We already knew that the Justice Department’s Office of Legal Counsel held a broad view of executive power. But the memos released todaysuggest the OLC lawyers took that theory to a whole new level. In the memo(pdf) concerning the “President’s power as Commander in Chief to transfer captured terrorists to the control and custody of foreign nations,” which I wrote about earlier, former OLC lawyer Jay Bybee cites a legal case from 1862 (couldn’t he find anything more recent?) and wrote that “the President’s discretion in exercising the Commander-in-Chief power is complete, and his military decisions are not subject to challenge in the courts.” Such power includes “the power to ‘dispose of the liberty’ of prisoners captured during military engagements.” He goes on: “Our constitutional history and practice confirms this: the President has since the Founding era exercised exclusive and virtually unfettered control over the disposition of enemy soldiers and agents captured in time of war.”

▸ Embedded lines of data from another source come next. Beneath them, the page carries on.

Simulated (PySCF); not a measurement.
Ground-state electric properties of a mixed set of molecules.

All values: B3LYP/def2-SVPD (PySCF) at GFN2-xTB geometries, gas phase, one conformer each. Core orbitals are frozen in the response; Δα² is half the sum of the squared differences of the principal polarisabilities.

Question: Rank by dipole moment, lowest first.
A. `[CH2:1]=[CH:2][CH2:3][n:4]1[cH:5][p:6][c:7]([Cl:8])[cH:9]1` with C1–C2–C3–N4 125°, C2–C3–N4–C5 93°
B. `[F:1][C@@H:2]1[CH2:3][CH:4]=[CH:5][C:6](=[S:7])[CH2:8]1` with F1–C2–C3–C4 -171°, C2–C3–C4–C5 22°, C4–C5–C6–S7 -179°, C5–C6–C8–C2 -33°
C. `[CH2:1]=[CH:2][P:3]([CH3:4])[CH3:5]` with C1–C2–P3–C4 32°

Wow. That’s a lot of control. And no meddling Congress or judiciary is going to get in his way.
In another memo(pdf), “Re: Applicability of 18 U.S.C. 4001(a) to Military Detention of United States Citizens”, former Deputy Assistant Attorney General John Yoo arguesdthat the President’s unfettered power extends even to U.S. citizens deemed enemy combatants, such as Jose Padilla. In fact, even a U.S. law that states that “no citizen shall be imprisoned or otherwise detained by the United States except pursuant to an Act of Congress” does not apply if the President has decided that a U.S. citizen is an “enemy combatant,” Yoo wrote.
“As we explain below, the President’s authority to detain enemy combatants, including U.S. citizens, is based on his constitutional authority as Commander in Chief. We conclude that section 4001(a) [the US law referenced above] does not, and constitutionally could not, interfere with that authority.”
It’s worth noting that many of these opinions are no longer the official opinions of the Office of Legal Counsel. While some of the opinions released today have been explicitly withdrawn (not including the two referenced above), parts of others — particularly concerning the unfettered power of the president in wartime — have been disavowed, and we’ll be looking more carefully into exactly which parts of which memos still stand.
Still, the fact that the Bush administration was operating for several years with this understanding of the law raises serious questions about exactly how and against whom that unfettered executive power was exercised.